Montreal City Hall Removes Cross Because “We’re in a Very Different Time Now” March 23, 2019

Montreal City Hall Removes Cross Because “We’re in a Very Different Time Now”

The progressive neighbor of the United States is in the spotlight once again as Montreal, the largest city in Canada’s Quebec province, has removed a crucifix that sits in city hall because “we’re in a different time now.”

The Christian symbol isn’t necessarily illegal in Canada — which is secular but doesn’t have a strict separation of church and state engrained within its founding documents — but city officials said it wasn’t inclusive (and they’re right). They took the cross down as construction occurs in the council chamber, but they have no plans to put it back up.

The administration says the renovations are an opportunity to remove the crucifix.

The crucifix is an important part of Montreal’s heritage and history, but as a symbol, it does not reflect the modern reality of secularism in democratic institutions, Montreal Mayor Valérie Plante said.

“The decision is a recognition of the role of secularism in the institution, and for me, there is a stark distinction between individual and institutional secularism,” Plante said.

She added: “This is a place where we make decisions and it was originally put there to support decision making… I think we’re in a very different time now.”

It’s nice to see a group of politicians that actually practice inclusion and understand the importance of separating church and state. Of course, the Catholic Church didn’t see it that way.

The Roman Catholic Archdiocese of Montreal issued a statement Wednesday afternoon which didn’t overtly criticize the move but stressed that the crucifix is symbolic of the city’s roots and “a love for all humanity.”
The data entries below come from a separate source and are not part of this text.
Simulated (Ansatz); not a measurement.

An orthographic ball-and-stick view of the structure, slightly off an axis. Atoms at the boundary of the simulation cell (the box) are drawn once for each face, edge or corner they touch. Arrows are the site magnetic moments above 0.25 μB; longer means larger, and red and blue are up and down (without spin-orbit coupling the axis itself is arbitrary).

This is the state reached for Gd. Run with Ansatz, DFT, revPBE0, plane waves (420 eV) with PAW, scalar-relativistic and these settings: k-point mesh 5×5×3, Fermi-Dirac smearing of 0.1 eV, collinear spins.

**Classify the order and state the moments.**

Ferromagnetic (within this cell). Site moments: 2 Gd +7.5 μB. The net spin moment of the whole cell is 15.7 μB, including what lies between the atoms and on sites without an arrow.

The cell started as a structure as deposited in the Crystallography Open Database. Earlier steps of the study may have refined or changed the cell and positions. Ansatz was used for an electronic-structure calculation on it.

Nothing forbids us, and our respective beliefs, from being present in the public space in an attitude of respect and openness, since we share the same common humanity,” said the spokesperson for the archibishop, Erika Jacinto.

There may not be any law against the religious display, but I would certainly dispute that a symbol of torture represents “a love for all humanity” to most. In fact, to me it represents the Catholic controversies involving sexual abuse of young kids.

Still, Catholics are pushing back hard against the common-sense decision. The move means the city “doesn’t need Christ,” according to Catholic News Agency.

I couldn’t agree more. City hall will be just fine without the religious symbol hanging on the wall.